Grants received since January top $13 million
June 1, 2001
KALAMAZOO -- More than $13 million in grant funding was awarded to Western Michigan University during the first four months of 2001, according to a report presented to the University's Board of Trustees at its May 30 meeting.
A total of $13,306,034 was received for the months of January, February, March and April, bringing the total of grants received by the University since the July 1 start of the fiscal year to $21,467,811.
Of the 152 grant awards awarded to WMU during the four-month period, more than half were for research efforts at the University while a quarter were for public service initiatives.

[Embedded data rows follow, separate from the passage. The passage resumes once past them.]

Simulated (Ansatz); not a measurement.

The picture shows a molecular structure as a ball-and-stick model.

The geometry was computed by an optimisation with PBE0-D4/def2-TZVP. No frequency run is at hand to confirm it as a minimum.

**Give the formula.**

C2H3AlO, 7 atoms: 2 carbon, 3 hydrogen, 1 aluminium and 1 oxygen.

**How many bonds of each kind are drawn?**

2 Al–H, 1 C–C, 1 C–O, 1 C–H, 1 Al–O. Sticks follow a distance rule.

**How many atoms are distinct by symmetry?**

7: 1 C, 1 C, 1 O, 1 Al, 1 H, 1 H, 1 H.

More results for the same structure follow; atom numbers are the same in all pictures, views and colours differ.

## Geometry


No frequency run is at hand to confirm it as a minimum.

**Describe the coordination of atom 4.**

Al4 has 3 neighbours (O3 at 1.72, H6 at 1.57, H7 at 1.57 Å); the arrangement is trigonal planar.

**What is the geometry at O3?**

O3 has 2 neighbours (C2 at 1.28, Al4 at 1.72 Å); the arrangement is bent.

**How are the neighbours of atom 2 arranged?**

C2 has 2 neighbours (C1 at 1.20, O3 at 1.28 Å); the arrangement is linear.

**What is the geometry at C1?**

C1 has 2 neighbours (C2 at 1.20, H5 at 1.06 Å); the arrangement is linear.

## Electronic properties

The largest single grant received was a $1.89 million award from the Michigan Department of Corrections to Dr. C. Dennis Simpson, director of WMU's Specialty Program in Alcohol and Drug Abuse and professor of community health services, and James Kendrick, assistant professor of community health services. They will use the funding to continue providing residential substance abuse treatment in state prisons. Simpson and Kendrick also received two additional grants totaling $426,500 from that agency to provide substance abuse treatment services for prisoners, parolees and probationers.
WMU's Evaluation Center received a number of grants, including three awards from the National Science Foundation. Dr. Arlen Gullickson, the center's chief of staff, received two NSF grants, including a $373,034 award to continue developing methods for assessing the impact and effectiveness of Advanced Technological Education centers and $326,580 to develop materials, training and support services to improve the national evaluation of science and mathematics. The NSF also awarded $335,584 to Dr. Jerry Horn, principal research associate at the Evaluation Center, to assess student achievement and reform efforts in science and mathematics education. In addition, Dr. Gary Miron, also a principal research associate at the Evaluation Center, received $300,000 from the Pennsylvania Department of Education to evaluate that state's charter schools.
Carol Sundberg, director of the Center for Disability Services, received three grants totaling nearly $1.38 million from Kalamazoo Community Mental Health Services to provide daily living services to developmentally disabled adults.